Skip to content

anmolbhatia05/brane-compute-package

Repository files navigation

DOI CI

brane_compute

What does this package do ?

This package is used to perform the compute parts of the titanic kaggle contest. Namely -

  1. Mounting of datasets on the persistent folder (/data)
  2. Printing the shape of the dataset
  3. Preprocessing (aggreagtions + feature engineering)
  4. Modelling (+trianing)
  5. Accuracy

Steps to build and run this package

Follow this link to download all the dependcies and run the brane instance. (need to have both cli and instance installed and the instance running) and then follow from #6 below.

Or

Follow these instructions -
(Assuming you have docker, buildx plugin for docker, docker compose)

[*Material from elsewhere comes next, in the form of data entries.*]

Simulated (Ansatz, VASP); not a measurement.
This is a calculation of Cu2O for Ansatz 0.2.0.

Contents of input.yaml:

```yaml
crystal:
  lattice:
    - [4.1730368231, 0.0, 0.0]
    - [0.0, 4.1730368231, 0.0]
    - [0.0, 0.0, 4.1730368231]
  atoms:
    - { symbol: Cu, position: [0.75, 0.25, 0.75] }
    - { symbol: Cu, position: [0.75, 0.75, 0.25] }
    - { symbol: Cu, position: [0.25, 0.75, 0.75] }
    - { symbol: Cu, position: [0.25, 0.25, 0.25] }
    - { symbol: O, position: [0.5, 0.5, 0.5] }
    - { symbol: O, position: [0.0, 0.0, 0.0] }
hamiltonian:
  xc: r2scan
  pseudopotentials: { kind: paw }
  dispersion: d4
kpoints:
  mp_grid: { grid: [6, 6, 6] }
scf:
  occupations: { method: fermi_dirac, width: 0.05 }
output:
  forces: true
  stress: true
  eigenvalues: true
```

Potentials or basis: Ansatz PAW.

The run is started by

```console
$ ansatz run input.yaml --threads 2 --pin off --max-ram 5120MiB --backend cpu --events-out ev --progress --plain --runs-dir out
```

  1. Download brane repository - git clone https://github.com/epi-project/brane.git && cd brane

  2. do - chmod +x ./make.sh

  3. Download cli for linux - sudo wget -O /usr/local/bin/brane https://github.com/epi-project/brane/releases/latest/download/brane-linux

  4. (alternate for #3) For macOS - sudo wget -O /usr/local/bin/brane https://github.com/epi-project/brane/releases/latest/download/brane-darwin

  5. Start instance - ./make.sh start-instance --precompiled

  6. Run the following to build the package - brane build ./container.yml

  7. Push the package to run it remotely in your instance (do brane login http://127.0.0.1 --user <username> first) - brane push brane_compute

  8. Use branescript (import this package in it by adding import brane_compute; on the top) or do brane repl --remote http://127.0.0.1:50053 (If you running on a K8 cluster, use the cluster address instead)

Or

You can read the next section to import the package directly from this github repository.

How to import/download this package from Github ?

Assuming that you have brane cli and brane instance downloaded and deployed on your local/K8 cluster, then you can run the following command -> brane import web-services-and-cloud-based-systems/brane-compute-package

This will import the package on your container registry hosted on your local/K8 cluster. Then you can use this package in your branescripts or on the repl.

Brane (external) functions list for this package

Brane function Description Input Output Result
mount Function that mounts the train.csv and test.csv files in this brane package in the /data folder - Returns string - "done"/"error" train.csv and test.csv is available in /data
data_shape Function that returns the shape of the dataframe after reading the data from a file. path of the file shape shape of the data
preprocessing Function that preprocesses the dataset (train, test) path, isTrain Integer - 0 (success)/error code Preprocesses dataset for models
modelling Function to train the model on the basis mode provided. Mode is the identifier for the machine learning model provided. path_train, path_test, mode 0/error code output vector
get_model_accuracy Function to check the model accuracy name output accuracy pf the model

There are a few helper functions that are called internally, from within the brane functions:

  1. get_df
  2. name_proc
  3. imputting_na_values
  4. cat_to_num
  5. missingAge
  6. family

Automated builds and testing for this package

We have set automated build for this package using github actions and also run tests (pytest) on it. The triggers are push and pull_request, but, one can run it manually as well. Please refer to the image below to see how. (Click on run workflow(CI))

How to run the tests locally ?

Assuming that you are in the root of the repository and downloaded the depencies (in the requirements.txt file), run pytest -v.